The terrorist attacks of September 11 occurred shortly after I had returned from my summer visit and had laid the groundwork for this project. The attacks added urgency to this study, as stories on Afghanistan and Afghan women became front-page news. In addition, the unpredictable outcome of the ensuing war in Afghanistan prompted me to return to Pakistan and RAWA while I still could. Because RAWA had been so effective in documenting atrocities committed by the Northern Alliance when it last held power from 1992-1996, some elements of the alliance hate and fear RAWA as much as they do the Taliban. We did not know then, and we still do not know now, what the future will bring to Afghanistan, RAWA and the region.

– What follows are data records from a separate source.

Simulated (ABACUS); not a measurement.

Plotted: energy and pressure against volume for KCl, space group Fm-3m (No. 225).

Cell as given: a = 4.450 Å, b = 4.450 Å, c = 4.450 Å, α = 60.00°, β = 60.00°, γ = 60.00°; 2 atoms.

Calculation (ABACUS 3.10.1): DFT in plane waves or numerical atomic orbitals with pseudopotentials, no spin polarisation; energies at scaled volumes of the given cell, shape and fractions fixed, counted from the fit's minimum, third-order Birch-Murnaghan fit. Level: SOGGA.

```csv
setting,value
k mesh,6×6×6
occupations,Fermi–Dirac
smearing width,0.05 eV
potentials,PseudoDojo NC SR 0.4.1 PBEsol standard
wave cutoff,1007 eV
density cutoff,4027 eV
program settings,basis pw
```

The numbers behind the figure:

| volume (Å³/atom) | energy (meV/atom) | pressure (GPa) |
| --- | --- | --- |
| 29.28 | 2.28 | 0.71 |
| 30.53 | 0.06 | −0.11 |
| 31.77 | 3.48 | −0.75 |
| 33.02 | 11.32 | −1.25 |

As a qualitative, feminist researcher, I conducted formal and informal interviews as well as lived, ate, worked, and relaxed with RAWA members. I was in a RAWA community, watching BBC-TV with them when Hamid Karzai was sworn in as head of the interim government; I was teaching an English class for RAWA members at the stroke of midnight as an earth-shattering 2001 turned to what we could only hope would be a more peaceful 2002; I was in a refugee camp with RAWA when a member based in Afghanistan offered us samples from a daily humanitarian ration she had collected during the bombing; I was one of 1700 participants in the ceremony in Peshawar, Pakistan marking the 15th anniversary of the assassination of RAWA's founder, Meena; a week earlier I had watched children from RAWA schools and orphanages rehearse songs and poems they had written for the anniversary.
From each of these experiences I learned something different about RAWA. I saw the incredible tug of both hope and fear among RAWA members as Karzai was sworn in, promising a new day for Afghanistan, yet surrounded by men who represented a very scary period of time for most Afghan women. I heard first hand stories about the bombing in Afghanistan, and also saw RAWA members from different countries and contexts come together to share stories about their communities, their activities, and the refugee crisis. And I saw the behind-the-scenes community efforts as children were readied for a public commemoration that represents the heart of the organization, the tragic and inspiring loss of Meena’s life, an event that brings tears to the eyes of women who have confronted the Taliban head on.
The experiences I had living and working with RAWA and its members during my recent seven week visit have provided me with 400 pages of interview transcripts, participant observation and field notes; 900 memos, and 45 codes. In the following months, my task is to use these tools of qualitative research to accurately portray RAWA and the hundreds of people who shared their lives with me and trusted me with their stories. Giving voice to this community and drawing out the lessons that may inspire and inform resistance and resilience in other women’s communities is a task I look forward to with great excitement as well as a great feeling of responsibility.